The backcourt is suddenly legit
Pair Peterson with Keyonte George and you have two guards who can both create their own shot and set up others. George broke out last year as a 20-point scorer and a real floor general. Peterson can play off the ball or run the show. Defenses can’t double both of them. One of them is going to get a favorable matchup every time down the floor.
That kind of flexibility matters in a Western Conference that still runs through elite guard play. The Jazz have it now.
Size and defense are already in place
Utah made a big move in February when they added Jaren Jackson Jr., a two-time All-Star and one of the premier rim protectors in the league. Pair him with Lauri Markkanen, who spaces the floor and can carry an offense for stretches, and Walker Kessler if he sticks around — that’s a frontcourt that can match up with anybody. They have size. They have shooting. They have length on the defensive end.
And Ace Bailey is still developing. He made the All-Rookie second team last year and gives Will Hardy a long, athletic wing who keeps getting better. The Jazz now have two top-five picks under 21 on the same roster, both trending in the right direction.

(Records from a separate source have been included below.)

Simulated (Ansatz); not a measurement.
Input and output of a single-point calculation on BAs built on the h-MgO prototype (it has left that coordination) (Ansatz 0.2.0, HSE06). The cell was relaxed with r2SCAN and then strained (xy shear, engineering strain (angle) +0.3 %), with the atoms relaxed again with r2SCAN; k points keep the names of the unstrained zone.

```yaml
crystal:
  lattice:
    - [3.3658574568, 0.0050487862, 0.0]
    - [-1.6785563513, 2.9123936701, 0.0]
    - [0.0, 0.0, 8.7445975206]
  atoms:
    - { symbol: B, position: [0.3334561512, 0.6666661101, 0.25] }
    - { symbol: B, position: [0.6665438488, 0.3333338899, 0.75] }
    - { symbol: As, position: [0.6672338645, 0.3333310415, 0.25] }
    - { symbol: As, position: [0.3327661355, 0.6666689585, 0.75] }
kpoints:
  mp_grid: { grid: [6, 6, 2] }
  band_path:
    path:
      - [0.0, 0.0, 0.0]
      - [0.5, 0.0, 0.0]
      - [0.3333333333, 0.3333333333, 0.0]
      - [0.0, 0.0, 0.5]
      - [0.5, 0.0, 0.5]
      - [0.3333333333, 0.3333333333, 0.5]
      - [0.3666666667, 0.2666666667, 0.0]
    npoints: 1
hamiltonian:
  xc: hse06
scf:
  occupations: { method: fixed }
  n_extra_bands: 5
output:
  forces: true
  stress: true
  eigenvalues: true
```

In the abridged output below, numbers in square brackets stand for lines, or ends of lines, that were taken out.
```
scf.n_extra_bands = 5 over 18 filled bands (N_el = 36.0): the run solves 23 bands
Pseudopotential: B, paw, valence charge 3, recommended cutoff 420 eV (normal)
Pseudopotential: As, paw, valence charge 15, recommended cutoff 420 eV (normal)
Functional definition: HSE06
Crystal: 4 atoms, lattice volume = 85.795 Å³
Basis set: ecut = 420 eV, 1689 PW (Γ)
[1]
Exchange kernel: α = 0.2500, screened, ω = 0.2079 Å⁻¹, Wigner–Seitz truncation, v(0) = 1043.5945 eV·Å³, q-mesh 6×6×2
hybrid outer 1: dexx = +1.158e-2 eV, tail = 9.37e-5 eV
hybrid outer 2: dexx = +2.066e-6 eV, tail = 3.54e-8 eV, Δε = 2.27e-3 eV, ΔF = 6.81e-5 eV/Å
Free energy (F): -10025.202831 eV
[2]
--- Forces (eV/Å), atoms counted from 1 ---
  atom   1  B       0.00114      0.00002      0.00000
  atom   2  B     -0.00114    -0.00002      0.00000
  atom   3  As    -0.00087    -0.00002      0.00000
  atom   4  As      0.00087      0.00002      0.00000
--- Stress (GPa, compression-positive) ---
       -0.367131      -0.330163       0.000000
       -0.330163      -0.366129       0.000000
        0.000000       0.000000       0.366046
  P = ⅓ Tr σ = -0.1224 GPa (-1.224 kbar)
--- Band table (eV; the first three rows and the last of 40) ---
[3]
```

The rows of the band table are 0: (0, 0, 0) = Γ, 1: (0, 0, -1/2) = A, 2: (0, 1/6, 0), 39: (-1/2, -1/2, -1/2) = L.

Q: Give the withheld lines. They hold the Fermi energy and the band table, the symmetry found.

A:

Nobody is handing them a playoff spot
The West is a slog. Nobody is giving Utah a top-six seed. But the pieces fit the way real playoff teams fit. A scoring guard tandem. An All-Star defensive anchor. A stretch big who can take over offensively. A young wing who already plays winning minutes.
Peterson can take big shots from day one. The roster around him is built to chase wins, not lottery balls. The 22-60 season is over. By spring, don’t be surprised if the Jazz are climbing the seeding ladder while the rest of the West scrambles to keep pace.